Just when prominent Black scholars like Tomiko Brown-Nagin are calling for more attention to the roles unheralded people played in the Civil Rights Movement, along comes Herbert B. Rothschild Jr.'s account of his work as a volunteer leader of the American Civil Liberties Union of Louisiana during that turbulent time. In The Bad Old Days: A Decade of Struggling for Justice in Louisiana, published by Fulton Books, he chronicles the kinds of struggles that had to be waged in every city and town across the South before the rule of law could prevail.

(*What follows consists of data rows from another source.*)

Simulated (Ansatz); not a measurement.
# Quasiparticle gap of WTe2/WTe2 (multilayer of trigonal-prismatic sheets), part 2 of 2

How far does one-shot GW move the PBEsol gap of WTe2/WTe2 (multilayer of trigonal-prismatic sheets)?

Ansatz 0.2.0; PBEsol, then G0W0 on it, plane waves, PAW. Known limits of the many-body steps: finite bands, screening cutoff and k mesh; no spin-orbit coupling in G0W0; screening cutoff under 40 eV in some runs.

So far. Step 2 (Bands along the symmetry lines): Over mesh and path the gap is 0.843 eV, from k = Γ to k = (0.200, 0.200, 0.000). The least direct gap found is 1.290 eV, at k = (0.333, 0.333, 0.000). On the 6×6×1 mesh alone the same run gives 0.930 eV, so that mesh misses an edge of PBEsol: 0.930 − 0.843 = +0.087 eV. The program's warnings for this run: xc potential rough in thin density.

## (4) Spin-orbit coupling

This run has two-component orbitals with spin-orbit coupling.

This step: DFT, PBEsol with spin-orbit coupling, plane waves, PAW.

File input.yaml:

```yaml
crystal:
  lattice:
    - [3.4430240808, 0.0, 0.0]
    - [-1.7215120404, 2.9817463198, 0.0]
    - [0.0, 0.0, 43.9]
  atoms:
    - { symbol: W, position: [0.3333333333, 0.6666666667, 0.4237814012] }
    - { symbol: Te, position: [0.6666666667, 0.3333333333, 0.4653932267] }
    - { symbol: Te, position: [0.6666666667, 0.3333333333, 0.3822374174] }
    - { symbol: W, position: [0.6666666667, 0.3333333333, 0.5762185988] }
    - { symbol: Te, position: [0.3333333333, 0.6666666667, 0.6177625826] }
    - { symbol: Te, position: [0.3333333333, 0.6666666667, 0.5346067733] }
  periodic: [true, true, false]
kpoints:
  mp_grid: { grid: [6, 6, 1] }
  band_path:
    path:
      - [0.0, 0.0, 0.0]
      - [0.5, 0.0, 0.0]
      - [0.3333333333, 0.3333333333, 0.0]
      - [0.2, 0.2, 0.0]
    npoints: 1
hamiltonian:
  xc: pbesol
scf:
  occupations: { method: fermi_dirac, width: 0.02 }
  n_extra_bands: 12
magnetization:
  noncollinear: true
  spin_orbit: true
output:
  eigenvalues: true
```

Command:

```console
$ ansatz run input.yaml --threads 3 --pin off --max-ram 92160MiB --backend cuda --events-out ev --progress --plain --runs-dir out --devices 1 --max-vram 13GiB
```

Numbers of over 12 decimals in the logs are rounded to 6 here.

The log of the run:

In this blend of grassroots history and memoir, Rothschild tells story after story of confronting injustice. Engagingly written, his accounts bring to life a world that, while still recognizable, no longer exists as it did when he confronted it.
"I grew up in New Orleans in the 1940's and 1950's," Rothschild recalls. "During those years nothing prompted me to question the prevailing culture. It was the Civil Rights Movement that stirred my conscience, beginning with the desegregation of New Orleans schools. Footage of the white crowd cursing and threatening six-year-old Ruby Bridges as she walked so bravely into the Frantz school was shocking. My conversion was completed when James Chaney, Andrew Goodman and Michael Schwerner were murdered in Mississippi in 1964. I resolved to return South after I finished my graduate work and find a way into the struggle."
The way turned out to be the ACLU. While teaching at Louisiana State University, Rothschild formed and directed a chapter in Baton Rouge, then later served as state president and finally legislative director. Defending constitutional rights involved him in myriad struggles. In some, such as the Civil Rights and Women's movements, he played a supportive role. In others, such as protection of First Amendment exercise, reform of the criminal justice system, and rights of students and the mentally ill, he was prominent.
By 1978, when Rothschild re-focused his activism on ending the nuclear arms race, the Old South, organized around the subordination, exploitation and humiliation of Black people, had been transformed into something more like the rest of the country. That momentous change required the efforts and sacrifices of countless people, most of whose names will never appear in the standard histories of those times.
Readers who wish to experience this illuminating work can purchase The Bad Old Days: A Decade of Struggling for Justice in Louisiana at bookstores everywhere, or online at the Apple iTunes Store, Amazon, Google Play or Barnes & Noble.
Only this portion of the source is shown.